CIVICUS statement at the 77th Session of the African Commission on Human and Peoples Rights
Agenda Item 3 (Human rights situation in Africa)
Statement on the situation of environmental human rights defenders in Africa
Delivered by Paul Mulindwa
Global civil society alliance CIVICUS and partners under Environmental Rights Legal Framework Coalition congratulate the Chair, on your re-election for the 2nd mandate as the chair of the Commission, and we commit to a continued collaboration. We welcome this opportunity to address the African Commission on the situation of environmental human rights defenders in Africa.
Honourable Chairperson, the situation of environmental human rights defenders across Africa in 2023 continues to be dire, in the face of ever-increasing environmental degradation, natural disasters caused by the effects of climate change, and abuses against vulnerable communities for profit or so-called progress. Increased armed conflicts and insecurity have left communities in extractive areas particularly vulnerable to abuses without safe access to courts or remedy.

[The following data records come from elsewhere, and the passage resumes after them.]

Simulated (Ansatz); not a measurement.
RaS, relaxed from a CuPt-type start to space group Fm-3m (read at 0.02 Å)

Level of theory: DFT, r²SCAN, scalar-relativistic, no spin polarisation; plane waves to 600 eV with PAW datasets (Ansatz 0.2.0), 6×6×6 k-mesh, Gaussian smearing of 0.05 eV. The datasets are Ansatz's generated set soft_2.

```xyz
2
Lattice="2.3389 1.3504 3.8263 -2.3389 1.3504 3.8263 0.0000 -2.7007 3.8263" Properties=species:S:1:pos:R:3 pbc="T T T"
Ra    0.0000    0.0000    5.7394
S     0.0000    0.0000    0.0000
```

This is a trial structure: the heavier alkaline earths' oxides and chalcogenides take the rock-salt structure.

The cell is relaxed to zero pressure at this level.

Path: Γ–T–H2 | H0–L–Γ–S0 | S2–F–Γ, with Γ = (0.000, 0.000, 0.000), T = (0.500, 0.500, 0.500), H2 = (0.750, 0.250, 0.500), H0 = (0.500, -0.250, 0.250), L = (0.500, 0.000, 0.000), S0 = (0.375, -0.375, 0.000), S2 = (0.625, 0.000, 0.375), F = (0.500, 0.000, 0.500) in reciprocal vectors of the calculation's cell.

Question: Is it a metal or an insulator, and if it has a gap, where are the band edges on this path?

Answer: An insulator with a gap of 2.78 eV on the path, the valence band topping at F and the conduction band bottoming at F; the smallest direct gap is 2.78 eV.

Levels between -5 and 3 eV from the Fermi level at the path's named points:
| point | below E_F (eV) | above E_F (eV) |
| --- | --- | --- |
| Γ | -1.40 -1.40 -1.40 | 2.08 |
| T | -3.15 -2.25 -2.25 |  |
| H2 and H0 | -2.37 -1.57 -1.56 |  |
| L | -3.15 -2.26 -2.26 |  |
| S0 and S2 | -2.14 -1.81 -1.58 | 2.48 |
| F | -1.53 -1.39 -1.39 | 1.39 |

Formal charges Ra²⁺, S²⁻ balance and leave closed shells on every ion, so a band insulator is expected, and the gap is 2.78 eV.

Between January 2015 – March 2023, the Business & Human Rights Resource Centre tracked more than 4,700 global attacks against human rights defenders raising concerns about harmful business practices, with 75% of these attacks being against environmental human rights defenders. 431 of the attacks documented were against defenders in Africa, including 68 attacks in 2022 and 2023.
Despite the African Charter on Human and Peoples’ Rights and subsequent instruments recognising most of the rights affected by climate change, many vulnerable communities including Indigenous Peoples are adversely affected. Yet, in 2023, many African governments still face significant challenges in the implementation and enforcement of such frameworks.
The closing of civic space through restrictive legislation, judicial harassment, intimidation and attacks against indigenous peoples, civil society organisations, media actors, and environmental and land defenders create real barriers for progress. Increases in attacks against human rights defenders and communities has been exacerbated by harmful business practices across the continent.
The lack of regulation and accountability for violations of environmental rights and environmental degradation, and against environmental defenders, particularly by the business sector, jeopardises Africa’s vision 2063 for prosperous sustainable development in a continent-wide free trade area.
CIVICUS also commends the Commission for passing its Resolution on Business and Human Rights in Africa (ACHPR/Res.550 (LXXIV) 2023) as a critical first step in regional implementation of the UN Guiding Principles on Business and Human Rights and advancing the business and human rights agenda and notes the urgent need for the establishment of a regional instrument for accountability for corporate entities for environmental abuses.
Honourable Chairperson, we therefore urge the African Commission on Human and Peoples’ Rights to:
- Adopt a resolution for the drafting of a regional instrument for the protection of Environmental Rights in Africa.
- Expedite the process of the drafting of an African Regional Instrument to Regulate the Activities of Transnational Corporations and other Business Enterprises, towards ensuring accountability and access to remedy for business-related human rights violations in Africa, with particular focus on marginalized and vulnerable populations, in accordance with Resolution on Business and Human Rights in Africa (ACHPR/Res.550 (LXXIV) 2023).
- Adopt a resolution for a moratorium on resource extraction activities in conflict and fragile state in Africa.